2025-12-11

Weekly Rant: Architectural Erosion

This post is part of the “Weekly Rant” series

This week’s rant is slightly less ranty than expected, for which I sincerely apologize in advance. Also I’m publishing on a Thursday to please a specifically impatient reader. Subsequent rants will likely still be on Friday.

I want to share a pattern I’ve noticed over the years. I’d join a team, they’d already have some “legacy” system (some things are instantly legacy) that wasn’t “modularized” correctly. The boundaries around whatever the unit of re-usability is (modules, packages, whatever), would not be correct (anymore?). This is a form of software rot. I’ve seen people use different names for different minor variations of the phenomenon: architectur(e|al) (drift|erosion). I prefer the later of those options.

After encountering this, I would subsequently recommend to “collapse everything” and re-factor back into “modules”. Intuitively, that’s what I’ve felt that needed to be done, and indeed it significantly improved the system each time it was done. All the behavior is there, I realized, it’s just split in a way that makes things that should be easy to change hard to change, and vice-versa. It was aiming to fix decoupling and cohesion by breaking down all walls, remodelling, and putting them back up. Or in more precise terms, I proposed large scale restructuring (macro-refactoring) of the system’s modular structure, iteratively coalescing (merging or consolidating modules) and re-modularizing (splitting or extracting new modules), with the aim to repair or improve the orthogonal properties of the system’s modularization without changing its external behavior.

It’s worth stressing that I’m using the term “module” in the most generic sense possible, as “some unit of software at a medium high level of granularity: smaller than a subsystem, generally larger than a file containing multiple data types, or a namespace”. Sometimes it’s called a “module”, often a “package”. I think “module” makes much more sense but many language creators historically have not agreed, judging by the state of things.

Anyway, in formalizing my thoughts on the process, I (much later) discovered it to be known in academic circlejerks – euh circles – as architectural remodularization. Actual research has been done in this area, a double digit number of papers published on the topic. Most of it seems to revolve around establishing mechanisms for methodological or even automated approaches to the process (recent example), using code metrics, heuristics and analysis to imply specific changes to the modularization. While theoretically interesting, practical applicability is currently low. I’m proposing nothing quite as fanciful.

If your starting point is well-structured enough (i.e., the boundaries are incorrect but the code somewhat consistently adheres to a well-defined architecture), you can perhaps do some simple scripting that automates the process for at least this specific starting architecture. Whether that is worth it over just doing the work manually, considering it’s a one-off (the same script will not work next time) is a different equation. This only works if the source and target architectures are somewhat similar of course. Or rather the more you deviate from “just shuffling things around”, the more difficult it will become. If this is what you need long term, I suggest you go live in between some of the iterations.

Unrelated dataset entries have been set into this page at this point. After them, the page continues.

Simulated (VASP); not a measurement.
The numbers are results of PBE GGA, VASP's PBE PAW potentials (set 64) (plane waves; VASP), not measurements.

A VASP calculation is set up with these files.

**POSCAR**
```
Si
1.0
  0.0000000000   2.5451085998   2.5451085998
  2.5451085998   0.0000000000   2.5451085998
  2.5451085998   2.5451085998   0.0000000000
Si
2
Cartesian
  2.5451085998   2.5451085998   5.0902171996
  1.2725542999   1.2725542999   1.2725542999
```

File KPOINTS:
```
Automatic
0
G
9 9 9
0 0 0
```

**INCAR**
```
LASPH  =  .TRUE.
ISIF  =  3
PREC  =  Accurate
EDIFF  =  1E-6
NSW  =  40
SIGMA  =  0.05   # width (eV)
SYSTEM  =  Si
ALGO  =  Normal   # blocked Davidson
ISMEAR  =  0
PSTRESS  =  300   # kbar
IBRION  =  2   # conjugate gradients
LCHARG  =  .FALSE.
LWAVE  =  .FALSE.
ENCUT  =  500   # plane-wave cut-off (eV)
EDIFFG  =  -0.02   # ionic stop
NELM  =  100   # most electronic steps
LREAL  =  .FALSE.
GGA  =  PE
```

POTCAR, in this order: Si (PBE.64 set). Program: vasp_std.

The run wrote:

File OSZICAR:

Primarily, this involves discipline, persistence and a good deal of time across many iterations. The mental equivalent of “elbow grease”.

Practical Real World Strategy

This involves breaking everything (from a functional perspective) and fixing it again. In that sense it can be considered a high risk operation. Having a decent number of functional and unit tests are a must have before even considering this. Even then, it’s risky and definitely time consuming. Not something for a Friday afternoon. Merging master quickly becomes a conflict nightmare, which is a good argument for scripting the process.

But, if I ignore the overtime I had to put in, in some of these cases, this has been a very successful strategy:

Consolidate/coalesce

Move code into the same “module”. Whatever you need to do to completely break module level isolation so all code can talk.

Refactor

Restructure the code, fixing (and/or writing) integration tests as needed. The goal is remodel the dependencies in such a way it will be easy to split into modules. Resist micro refactorings. Really, do not do it. If the change you just made is not immediately required for the higher level restructuring, revert it. This is harder than it sounds.

Extract/split

Do the actual split and fix all the tests. It’s going to require a good deal of integration tests. The functional tests obviously should not change unless you find a (verifiable) error in them.

Iterate

Depending on the size of the system you may want to zoom in and out on specific parts of the system and apply the same pattern at different levels of granularity. Eg, hypothetically I might zoom into the billing-service specifically, remodularize it, zoom out and remodularize the billing-service and invoice-service in the finance subsystem, resulting in an accounting- and payments service because that makes more sense from a domain perspective.

It’s tempting to take it small bits at the time. Generally that’s the advice when doing any type of iterative approach. In this case you want to use as large bits as you can get away with. It’s hard to qualify what that exactly means. You want to be able to shuffle things around. But it shouldn’t take too long before tests pass again. If you feel that happens, just bail, take a step back. Of course, make sure you can always hit that proverbial undo button without having to start from scratch.

Happy remodelling.